I can only assume that it must be great fun and good money to voice characters in animated features, because those are the only reasons I can think of for Nick Frost, Jason Isaacs, Emily Watson and Jessica Brown Findlay to have signed onto Monster Family, a lifeless, meandering mashup of The Incredibles and Monster House with a few blood drips of Monster Squad. It’s all neither funny nor sweet and seems as though someone Mad-Libbed the script together in the last few minutes before drifting off to sleep. It comes as no surprise that there are six writing credits.

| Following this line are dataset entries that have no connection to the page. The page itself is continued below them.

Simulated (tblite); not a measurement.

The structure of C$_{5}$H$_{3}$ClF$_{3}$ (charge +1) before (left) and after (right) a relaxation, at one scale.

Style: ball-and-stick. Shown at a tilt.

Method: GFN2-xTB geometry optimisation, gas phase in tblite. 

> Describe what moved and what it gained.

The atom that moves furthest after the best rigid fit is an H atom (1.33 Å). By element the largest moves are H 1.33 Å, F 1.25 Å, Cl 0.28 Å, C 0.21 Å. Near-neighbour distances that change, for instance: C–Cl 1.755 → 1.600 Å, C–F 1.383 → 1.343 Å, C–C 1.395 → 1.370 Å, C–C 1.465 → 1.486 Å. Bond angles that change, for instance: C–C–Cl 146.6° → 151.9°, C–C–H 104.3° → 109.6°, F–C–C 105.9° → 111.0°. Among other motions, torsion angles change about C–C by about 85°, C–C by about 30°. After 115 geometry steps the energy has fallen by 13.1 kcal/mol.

Directed by Holger Tappe, the film focuses on an unhappy wife and mother (Watson) who accidentally calls Dracula (Isaacs) and is suddenly his romantic target. Dracula sends a witch, Baba Yaga (Catherine Tate), to turn the mother into a vampire because Dracula doesn’t want to bite her, as this would somehow steal the essence he so loves about her. That’s a weird argument about the value of an unravished woman’s purity for a family movie, and it's one of many we get in this film.

Meanwhile, the family — mom, dad (Frost), daughter Fay (Findlay) and son Max (Ethan Rouse) — attends a Halloween party in monster costumes. They get mistaken for a hired band, then thrown out of the venue into an alley, where the witch confronts the mother and accidentally turns the whole family into monsters for real — a vampire, Frankenstein’s monster, a werewolf and a mummy. Then Baba Yaga uses a faulty magic amulet to lead the mother on a lengthy chase, with mom using her new vampire powers to track the witch all over the city. Then the family realizes she’s heading to London’s Eye, and they have to board a plane to find her. This is all in the first 20 minutes.

I’ve not gotten to the subplots about villainous supermodels or the ones about bullies, an amorous Imhotep, a desert oasis detour or the mother’s hippie bookstore employee who uses the power of kindness to save them or even the one about the dad’s nervous stomach — he’s constantly farting a noxious lime-green gas. Frost speaks about five lines total, and the rest of the time just groans while his character lets ’em rip.

Nothing matters in this movie; stuff just happens.

The existence of a film like this, one whose creators put a great deal of thought into their 3-D animation and almost none into its story, isn’t an anomaly. Tappe made another knockoff film in 2012 called Animals United, with a voice cast including Stephen Fry, Vanessa Redgrave and Jim Broadbent. The most accurate review of that film came from British critic Robbie Collin, who called it “Badagascar,” referring to its aping of Madagascar — and its demonstration of little understanding of why that film was so critically lauded. A German production, Animals United still made $51 million at the international box office and likely more from DVD sales to parents in need of literally anything for their kids to gawk at for a couple of hours.

Family films that deftly face down difficult issues, such as racism (Zootopia), wrongful incarceration and immigration (Paddington 2) and inequality (Moana), become classics for a reason. Sometimes, thankfully, this translates into a box office or home-video success. Other times, The Emoji Movie and its ilk dominate. God help the parents whose kids fall in love with Monster Family.